Paak’s ‘Oxnard’ Lacks Thematic and Sonic Cohesion

Oxnard

Anderson Paak’s highly anticipated third album, Oxnard, the follow up to his breakthrough album, Malibu, dropped on Friday. Named after his home town of Oxnard, Calif., the album is meant to represent the vibrant, hedonistic lifestyle of his home. The breezy, summery vibe of the album immediately makes you think of how fitting it was for a mid-summer release. In his attempt to capture the style and spirit of Los Angeles, Paak looks to his West Coast forefathers: Dr. Dre, his personal mentor; Snoop Dogg; Parliament Funkadelic; and more. The album lives and breathes West Coast, mixing generations of its music to give the listener a proper understanding of the environment that produced Brandon Paak Anderson.

The beats are dipped in Afro-centric origins and instrumentation, from Jamaican tint to Los Angeles funk. Paak has the ability to use a variety of methods to get his music and his message across, whether that be through singing, rapping, or spoken word implementation. The lyrics vary from descriptions of love, petty exes, and summertime fun, to ruminations on fame, growth, and even personal takes on the current state of the country.
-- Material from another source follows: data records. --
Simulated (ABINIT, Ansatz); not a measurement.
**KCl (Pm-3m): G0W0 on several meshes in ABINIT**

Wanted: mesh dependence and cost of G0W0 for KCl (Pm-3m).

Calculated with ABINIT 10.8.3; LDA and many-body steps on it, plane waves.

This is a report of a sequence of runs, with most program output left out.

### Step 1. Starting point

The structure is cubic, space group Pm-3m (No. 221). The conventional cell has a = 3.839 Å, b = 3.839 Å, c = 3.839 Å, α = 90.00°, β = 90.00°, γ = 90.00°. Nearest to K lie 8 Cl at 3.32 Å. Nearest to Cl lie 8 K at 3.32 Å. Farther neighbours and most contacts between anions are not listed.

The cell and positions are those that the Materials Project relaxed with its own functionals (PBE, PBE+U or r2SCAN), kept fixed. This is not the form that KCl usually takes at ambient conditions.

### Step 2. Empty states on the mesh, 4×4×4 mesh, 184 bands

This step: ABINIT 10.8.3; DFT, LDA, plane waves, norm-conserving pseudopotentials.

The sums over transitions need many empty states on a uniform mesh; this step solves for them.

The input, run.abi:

Paak, never one to be trapped in a box, manipulates his music in ways that look toward the past, present, and future—a blessing and a curse. On Oxnard, Paak often spreads himself far too thin, seeking something new, but occasionally falling below the bar, failing to deliver what many believed would be a new age West Coast classic.

An example of Paak failing at his attempt to capture the hedonistic and fun-loving feel of his hometown is the second track on the album, “Headlow,” a song about getting a blowjob on I-95. While the premise is both hilarious and engaging, the song is not. Paak’s voice sounds distant and low in order to capture the secrecy of the event, yet the loud and warm hook doesn’t flow with the feeling his verses attempt to provide. The dueling sounds and moods in the song provide a bit of confusion as to what feeling Paak is trying to deliver, and the skit at the end, in which he crashes his car yet begs his girl to keep going, are intended to be funny, but come off as uncomfortable.

Of course, not all of Oxnard fails to hit—far from it. The Kendrick Lamar-assisted “Tints” is a perfect example of a song that delivers exactly what it promises. It’s a perfect summertime flex song, in which Paak and Lamar ruminate about the ups and downs of fame. While they might enjoy the life and the opportunity it provides, the lack of privacy at times can be daunting, which is exactly why they need their tinted windows. Paak delivers his classic mixture of rap and song on this album, delivering an extremely fun flow with a warm, embracing hook about how he needs tints. Lamar, who has had a great year without a single solo release—having curated the soundtrack to the Black Panther movie—takes time to sit back and appreciate where he is and the comfort of his new life.



One of the songs on the album which will definitely turn heads is the song “6 Summers,” in which Paak decides to take the president to task, addressing a litany of issues like consumerism, sexual affairs, gun violence, xenophobia, and the tension he believes to be present. Paak, in a recent interview with NPR, addressed how he feels dissatisfied with the president’s administration and decided to air his frustrations out on the album. The song is definitely not the first to take aim at the current president, and probably won’t be the last, but Paak somewhat fails to deliver the critique he set out to provide.

Paak struggles to amount to the critiques of his contemporaries, especially to those of one of his collaborators: Lamar gave a much more concise critique of the current landscape in just one verse of his 2017 song “Lust,” a track from the Pulitzer Prize-winning album DAMN., than Paak manages to capture over the course of the whole song. Paak attempts a spoken-word style in the first half of the song, but the shift in the middle of the record provides a much more entertaining second half, in which the beat switches and Paak ups his flow. The last break looks inward, as Paak puts himself in the shoes of many who “smoke, drink, just to cope with the pain,” and asks the listeners to smoke instead of fight.

Oxnard tends to give the listener too much to really absorb, providing a roller coaster of sorts that elicits a dizzying response. Shifts and changes are far from unwelcome in music—look to Travis Scott’s recent release, Astroworld, for a good example of how one can use unexpected shifts and changes to provide great music. The difference is that Scott attempted to capture the feeling of a full day in an amusement park, as well as the feeling of losing something important and fighting to bring it back—Paak, in his attempt to create the feel of life in Oxnard, somewhat fails to fully provide a clear picture for the listener.